While a number of proposals, including query name minimization
[RFC7816] and running DNS over an encrypted tunnel [RFC7858], have
been made to mitigate that problem, they all appear to share the
common properties of security patches rather than designed-in
security or privacy mechanisms. While experience may prove otherwise
once (and if) they are widely deployed, it does not appear that any
of them are as satisfactory as a system with query privacy designed
in might be. More general tutorials on this issue have appeared
recently [Huston2017a].
3.6. Alternate Namespaces for Public Use in the DNS Framework: The
CLASS Problem
The DNS standards include specification of a CLASS value, which
"identifies a protocol family or instance of a protocol" (RFC 1034,
Section 3.6, and elsewhere). While CLASS was used effectively in the
early days of the DNS to manage different protocol families within
the same administrative environment, recent attempts to use it to
either partition the DNS namespace in other ways such as for
non-ASCII names (partially to address the issues in Sections 3.2 and
3.3) or use DNS mechanisms for entirely different namespaces have
exposed fundamental problems with the mechanism [Sullivan-Class].

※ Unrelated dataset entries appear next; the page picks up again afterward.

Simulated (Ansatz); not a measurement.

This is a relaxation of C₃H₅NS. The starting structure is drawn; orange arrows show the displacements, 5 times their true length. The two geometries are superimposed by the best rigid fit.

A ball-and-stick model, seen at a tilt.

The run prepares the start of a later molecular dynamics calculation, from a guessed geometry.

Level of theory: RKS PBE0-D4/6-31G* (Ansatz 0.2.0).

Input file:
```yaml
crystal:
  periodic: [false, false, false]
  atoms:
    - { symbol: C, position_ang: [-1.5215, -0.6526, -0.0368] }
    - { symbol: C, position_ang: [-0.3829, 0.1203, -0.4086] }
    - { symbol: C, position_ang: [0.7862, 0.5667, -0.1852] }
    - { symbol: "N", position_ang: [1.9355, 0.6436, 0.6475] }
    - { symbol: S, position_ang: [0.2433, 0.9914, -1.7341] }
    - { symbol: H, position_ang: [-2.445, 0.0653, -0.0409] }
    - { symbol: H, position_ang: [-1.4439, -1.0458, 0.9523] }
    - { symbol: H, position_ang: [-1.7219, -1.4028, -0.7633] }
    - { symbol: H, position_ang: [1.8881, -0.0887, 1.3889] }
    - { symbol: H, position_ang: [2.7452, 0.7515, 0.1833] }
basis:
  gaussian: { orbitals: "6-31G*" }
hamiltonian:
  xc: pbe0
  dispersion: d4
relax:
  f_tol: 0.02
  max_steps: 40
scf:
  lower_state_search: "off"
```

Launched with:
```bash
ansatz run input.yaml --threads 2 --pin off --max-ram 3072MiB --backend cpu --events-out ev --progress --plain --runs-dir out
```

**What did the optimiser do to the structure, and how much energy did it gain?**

Perhaps the most fundamental of those problems is disagreement about
whether multiple CLASSes were intended to exist within a given zone
(with records within RRSETs) or whether different CLASSes implied
different zones. Different implementations make different
assumptions [Faltstrom-2004] [Vixie-20170704]. These problems have
led to recommendations that it be dropped entirely [Sullivan-Class],
but discussions on the IETF list and in WGs in mid-2017 made it clear
that there is no clear consensus on that matter.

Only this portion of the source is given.